Well… there’s a PART II that was just put up, and I listened to it today.

I have to say that after talking about how much I enjoyed the first show, this second one was a wee bit more annoying. Joe stopped waiting for responses, and did the somewhat standard “conspiracy theorist” tactic of throwing out EVERY POSSIBLE question, and just saying that “it doesn’t make SENSE!” He would point out THIS inconsistency (and Phil would try to address it) and then he’d throw out THIS inconsistency (and Phil would try to address it) and then he’d…

After a while it just got tiring.

Phil did his best, but being on the phone end this time, I think he was at a disadvantage. Debating like this is VERY hard to do, especially when there is a set of FACTS that one side tries to adhere to.

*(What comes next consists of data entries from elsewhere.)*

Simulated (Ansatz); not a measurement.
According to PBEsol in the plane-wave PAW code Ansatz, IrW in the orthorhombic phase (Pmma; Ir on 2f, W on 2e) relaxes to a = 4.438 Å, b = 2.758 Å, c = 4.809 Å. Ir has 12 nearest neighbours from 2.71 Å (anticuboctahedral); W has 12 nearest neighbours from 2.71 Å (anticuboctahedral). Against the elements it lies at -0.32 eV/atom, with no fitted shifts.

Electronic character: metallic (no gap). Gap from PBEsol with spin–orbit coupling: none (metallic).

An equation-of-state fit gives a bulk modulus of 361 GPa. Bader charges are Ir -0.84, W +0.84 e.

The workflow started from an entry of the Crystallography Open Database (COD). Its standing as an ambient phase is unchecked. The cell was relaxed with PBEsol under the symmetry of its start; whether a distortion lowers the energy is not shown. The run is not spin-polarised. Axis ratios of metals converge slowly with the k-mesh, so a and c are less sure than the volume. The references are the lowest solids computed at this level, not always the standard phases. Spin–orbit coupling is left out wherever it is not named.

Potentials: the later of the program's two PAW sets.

Here's the thing: Complex systems are easy to pick apart. Period. When there’s SO much data available, it EASY to start seeing patterns and inconsistencies THAT AREN’T THERE. When you address and approach an issue with a PRE –CONCEIVED conclusion, that conclusion will only be RE-ENFORCED with every bit of “PSEUDO CONFIRMING” data you find. It happens with conspiracy theories, it happens with fortune tellers, it happens with “hidden messages”, it happens with Paul being dead.

You can look at ANY complex system and start to find internal inconsistencies or patterns and equate a general design or grand scheme to it, so long as you’re looking “backward” for a pre-established conclusion.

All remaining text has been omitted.